CHINA'S WTO MEMBERSHIP IN THE SECOND YEAR


TESTIMONY OF

ROBERT A. KAPP

PRESIDENT

THE US-CHINA BUSINESS COUNCIL

TO THE TRADE POLICY STAFF COMMITTEE

OCTOBER 3, 2003



Members of the TPSC, ladies and gentlemen:

Thank you for convening this meeting to discuss China's progress in implementation of its WTO accession commitments during the second year of its membership in the organization.

I will keep my remarks very brief, referring members of the Committee to a longer written document, prepared by the exceptionally capable staff of the US-China Business Council led by Director of Business Advisory Services Karen M. Sutter. The written submission draws on results of a poll of the Council's members. While the total number of respondents to our questionnaire was not enormous, we feel that a very substantial portion of the corporate membership most directly affected by specific WTO accession issues did respond, and that the conclusions we have drawn from their comments merit serious consideration.
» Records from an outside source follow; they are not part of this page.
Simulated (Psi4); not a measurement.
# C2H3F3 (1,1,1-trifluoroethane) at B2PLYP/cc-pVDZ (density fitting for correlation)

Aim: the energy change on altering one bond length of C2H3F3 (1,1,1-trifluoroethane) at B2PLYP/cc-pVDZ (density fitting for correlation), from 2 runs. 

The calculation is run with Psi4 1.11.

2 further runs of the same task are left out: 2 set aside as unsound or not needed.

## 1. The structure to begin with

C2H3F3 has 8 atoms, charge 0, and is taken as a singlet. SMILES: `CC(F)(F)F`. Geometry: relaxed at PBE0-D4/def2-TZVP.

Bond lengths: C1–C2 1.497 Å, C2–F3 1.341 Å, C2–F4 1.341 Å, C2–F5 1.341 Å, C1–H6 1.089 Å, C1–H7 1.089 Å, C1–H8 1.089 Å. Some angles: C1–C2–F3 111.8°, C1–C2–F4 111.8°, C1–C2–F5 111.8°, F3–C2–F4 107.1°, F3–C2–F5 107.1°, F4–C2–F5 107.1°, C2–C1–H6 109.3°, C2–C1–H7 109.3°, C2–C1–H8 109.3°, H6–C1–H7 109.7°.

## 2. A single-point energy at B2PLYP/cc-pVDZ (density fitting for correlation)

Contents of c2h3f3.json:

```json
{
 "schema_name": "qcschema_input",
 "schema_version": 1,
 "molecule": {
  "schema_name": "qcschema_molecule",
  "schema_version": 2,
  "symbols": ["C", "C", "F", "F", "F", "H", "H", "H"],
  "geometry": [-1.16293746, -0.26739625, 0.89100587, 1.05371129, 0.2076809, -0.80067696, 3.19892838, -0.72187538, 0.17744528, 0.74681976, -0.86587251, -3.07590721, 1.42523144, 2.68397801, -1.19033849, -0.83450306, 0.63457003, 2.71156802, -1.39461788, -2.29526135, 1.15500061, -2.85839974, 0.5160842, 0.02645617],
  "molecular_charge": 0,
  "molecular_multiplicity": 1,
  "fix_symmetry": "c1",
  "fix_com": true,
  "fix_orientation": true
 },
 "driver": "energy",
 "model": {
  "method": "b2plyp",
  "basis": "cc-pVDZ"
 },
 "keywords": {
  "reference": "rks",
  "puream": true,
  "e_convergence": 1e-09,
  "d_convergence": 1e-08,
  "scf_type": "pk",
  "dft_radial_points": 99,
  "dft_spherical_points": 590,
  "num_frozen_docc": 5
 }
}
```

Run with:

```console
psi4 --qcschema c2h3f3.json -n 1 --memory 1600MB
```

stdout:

Last year, as we approached the end of the first year of China's WTO membership, I noted that the "glass was half full," rather than "half empty," primarily because China had made massive efforts to adjust its laws to make them compatible with WTO requirements and to train large numbers of relevant government officials in the concepts and practices implied by WTO membership, and because China had acted effectively to reduce its tariffs as required by its WTO accession commitments. I also noted that a number of "Year One" commitments had not been fully implemented, and commented that for this and other reasons, "Year Two" would prove to be a critical point in the multi-year process of full implementation laid out by those WTO accession agreements.

Before turning briefly to report on what the Council perceives as Year Two winds down, let me offer a couple of contextual comments.

First, it is important to note that overall US-China business has grown extremely rapidly in 2003, and that China, whose economy has been advancing (in spite of the SARS crisis) at a torrid pace, is both importing from and exporting to the world in massively increased volumes. Chinese government statistics show Chinese exports in the first quarter of 2003 up by 33 percent over the same period in the preceding year, and Chinese global imports up by a remarkable 52%. The same statistical source shows that China's global trade balance the first quarter of 2003 was negative by a billion dollars, as compared with a positive balance of over seven billion dollars a year ago; full-year 2002 balance was positive by $30 billion, and it will be interesting to see how full-year 2003 shapes up.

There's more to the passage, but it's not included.